Will The Real Mother Goose Please Stand Up?
Mother Goose
songs and stories have entertained children for hundreds of years. When my first son was born my first book purchase was this one and when he was just tiny I read the nursery rhymes and fantasies from its pages … singing those from the Record Album I owned as a child. I read it to my babies and children for many years.
No one can positively claim to know where Mother Goose originated, although many historians have tried. She probably began back when stories were told and retold and not written down. Several Queens are linked to her name, a French Queen Bertha, who was known as “Queen Goose foot” or “Goose footed Bertha” because of one of her feet which was extra large and webbed. A different Queen Bertha, was said to have given birth to a child with the head of a goose … (that is a legend I don’t believe at all).
I prefer the story from Boston, Massachusetts, that Mother Goose was actually the wife of Isaac Goose in the 1660′s. She was actually Isaac’s second wife and each of them had ten children when they were married, which is a walloping total of twenty children. Now if that wouldn’t inspire “The Old Woman Who Lived in a Shoe” nothing would! After her husband passed away she went to live with her oldest daughter whose husband was a publisher. Over the years she had sung so many little songs and rhymes to her grandchildren and their friends that he decided to print them. Unfortunately, this is one of the least believed by the Mother Goose historians. What is for sure, however, is that over the years there were many different writers in different times (both men and women) who added to her repertoire in folklore fashion.
The first nursery rhymes (which are attributed to Mother Goose) that I r
emember were “Jack and Jill” and “Peter, Peter Pumpkin Eater”. I can remember my Grandma Matheson telling them to me as I sat on her lap. When I got my own record player for Christmas the year I was probably 10 years old the album that came with it was my favorite. The picture on this album doesn’t look familiar but these are the songs I learned every one of these songs and later sang them all to my children.
One of my favorite Mother Goose memories was when we lived in Blanding, My friend, Claudia Black and I created a “Mother Goose/Mother Nature” act that kept us busy doing our little skits around town at different parties. If I do say so myself, we were hilarious. Mother Goose spouted off a few ditties that hadn’t made her book … that included people who lived in the town … and Mother Nature, well, you KNOW it’s not nice to fool Mother Nature. I bet you didn’t know they could sing and dance either! As you can see we made the local newspaper but I wish I had a better picture of us.
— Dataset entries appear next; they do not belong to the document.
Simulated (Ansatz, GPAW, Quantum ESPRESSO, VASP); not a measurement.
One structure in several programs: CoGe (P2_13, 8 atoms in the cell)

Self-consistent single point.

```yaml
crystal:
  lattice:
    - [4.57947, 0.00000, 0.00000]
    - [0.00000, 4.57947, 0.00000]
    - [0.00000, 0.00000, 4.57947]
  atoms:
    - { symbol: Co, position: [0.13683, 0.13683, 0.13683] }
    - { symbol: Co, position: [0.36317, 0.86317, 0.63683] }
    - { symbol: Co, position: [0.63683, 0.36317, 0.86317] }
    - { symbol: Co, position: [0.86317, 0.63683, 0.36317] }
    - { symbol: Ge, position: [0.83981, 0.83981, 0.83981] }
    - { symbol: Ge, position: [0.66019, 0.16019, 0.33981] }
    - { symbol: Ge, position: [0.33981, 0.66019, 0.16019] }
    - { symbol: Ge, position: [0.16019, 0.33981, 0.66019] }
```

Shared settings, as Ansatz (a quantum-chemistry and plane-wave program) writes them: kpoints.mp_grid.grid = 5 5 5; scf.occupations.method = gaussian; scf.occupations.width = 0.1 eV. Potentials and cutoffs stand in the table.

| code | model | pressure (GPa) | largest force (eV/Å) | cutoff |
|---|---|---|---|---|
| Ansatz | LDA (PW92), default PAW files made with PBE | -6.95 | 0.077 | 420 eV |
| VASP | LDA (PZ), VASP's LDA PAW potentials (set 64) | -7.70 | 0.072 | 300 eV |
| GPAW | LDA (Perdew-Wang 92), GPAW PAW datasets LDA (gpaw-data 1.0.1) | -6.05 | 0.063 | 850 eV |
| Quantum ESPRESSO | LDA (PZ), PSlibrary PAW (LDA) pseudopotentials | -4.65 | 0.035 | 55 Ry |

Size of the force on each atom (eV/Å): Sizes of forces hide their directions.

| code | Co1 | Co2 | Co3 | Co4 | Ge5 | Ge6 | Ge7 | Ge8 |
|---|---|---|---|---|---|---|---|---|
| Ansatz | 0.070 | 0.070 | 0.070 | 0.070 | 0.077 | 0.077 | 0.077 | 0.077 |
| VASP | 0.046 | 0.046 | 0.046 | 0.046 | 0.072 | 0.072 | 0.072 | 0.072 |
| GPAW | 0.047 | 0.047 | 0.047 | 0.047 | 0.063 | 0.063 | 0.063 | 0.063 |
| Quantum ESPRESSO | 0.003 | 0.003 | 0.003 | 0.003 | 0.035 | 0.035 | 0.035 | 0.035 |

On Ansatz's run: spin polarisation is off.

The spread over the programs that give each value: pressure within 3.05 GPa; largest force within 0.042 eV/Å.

The only thing I really know about Mother Nature is that in prehistoric times people worshipped goddesses to do with fertility and crops. Algonquin legend says that “beneath the clouds live the Earth-Mother from whom is derived the Water of Life, who at her bosom feeds plants, animals and men.” I’ll have to tell that to Claudia. She was particular about her bosom … and didn’t even nurse her own children, let alone plans, animals, and men. I would say that her six, and my five children qualified us under “fertility”, however.